Marlins Video
For the 1998 Florida Marlins, there were far more moments to forget than remember. On this day 25 years ago, however, the Marlins pulled off a comeback for the ages.
Trailing 6-0 after eight innings, Florida rallied to stun the St. Louis Cardinals. After homering four times in the ninth inning, the Marlins scored a run in the 10th to pull off an unthinkable 7-6 victory.
With a win seemingly in the bag, the Cardinals turned to John Frascatore for the top of the ninth at Busch Stadium on Aug. 26, 1998. Eight pitches in, the Marlins had cut a six-run deficit in half.

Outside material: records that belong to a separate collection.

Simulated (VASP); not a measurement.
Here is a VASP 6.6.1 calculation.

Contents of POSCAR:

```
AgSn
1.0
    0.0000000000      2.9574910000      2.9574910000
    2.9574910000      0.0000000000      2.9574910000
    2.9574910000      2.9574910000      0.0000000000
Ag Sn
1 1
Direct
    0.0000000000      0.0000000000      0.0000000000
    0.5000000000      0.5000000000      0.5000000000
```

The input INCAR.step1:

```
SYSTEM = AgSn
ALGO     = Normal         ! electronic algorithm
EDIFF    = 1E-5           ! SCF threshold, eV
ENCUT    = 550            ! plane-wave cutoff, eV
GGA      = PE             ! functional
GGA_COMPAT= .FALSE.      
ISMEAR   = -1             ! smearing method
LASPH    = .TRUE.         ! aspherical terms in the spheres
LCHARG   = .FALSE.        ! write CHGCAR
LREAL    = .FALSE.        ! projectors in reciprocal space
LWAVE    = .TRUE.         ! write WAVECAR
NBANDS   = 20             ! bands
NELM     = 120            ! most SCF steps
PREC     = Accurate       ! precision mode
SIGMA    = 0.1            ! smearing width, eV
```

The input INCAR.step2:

Derrek Lee, Cliff Floyd and Kevin Orie opened the inning with back-to-back-to-back home runs. St. Louis then turned to Lance Painter, who got Randy Knorr to ground out before walking Luis Castillo and giving up a single to Dave Berg. With the tying run at the plate, manager Tony La Russa made another pitching change.
Jeff Brantley got the call for the Cardinals. On a 2-2 pitch to Mark Kotsay, the pinch-hitting lefty blasted a breaking ball into the bullpen behind the wall in right-centerfield for the game-tying three-run home run. Brantley followed by striking out Álex González and Todd Dunwoody, but the damage was done.
After Antonio Alfonseca worked a scoreless ninth, the Marlins came to the plate to face Juan Acevedo in the 10th inning. Lee struck out to begin the inning, but a single from Floyd and an error on St. Louis shortstop Luis Ordaz put two on for Knorr. On a 2-0 pitch, Knorr lined a fastball down the left-field line for an RBI double to give the Marlins their first lead, 7-6.
Acevedo would leave a pair of runners in scoring position, but the St. Louis offense could get nothing going in the 10th. Tom Lampkin singled to start the inning, but after Eli Marrero struck out, Pat Kelly grounded into a game-ending double play.
Prior to the bottom of the seventh inning, neither team had scored in St. Louis. After pushing a run across in the seventh, the Cardinals appeared to put the game away with five runs in the eighth. Two-run homers from Mark McGwire and John Mabry highlighted the big inning.
McGwire, Ron Gant, and Brian Jordan each finished with two hits for St. Louis. Floyd (4) and Orie (2) combined for six of the 10 hits for Florida.
Although the 1998 season culminated in a 54-108 record, the six-run ninth inning comeback remains the largest in team history. It came on this day a quarter-century ago.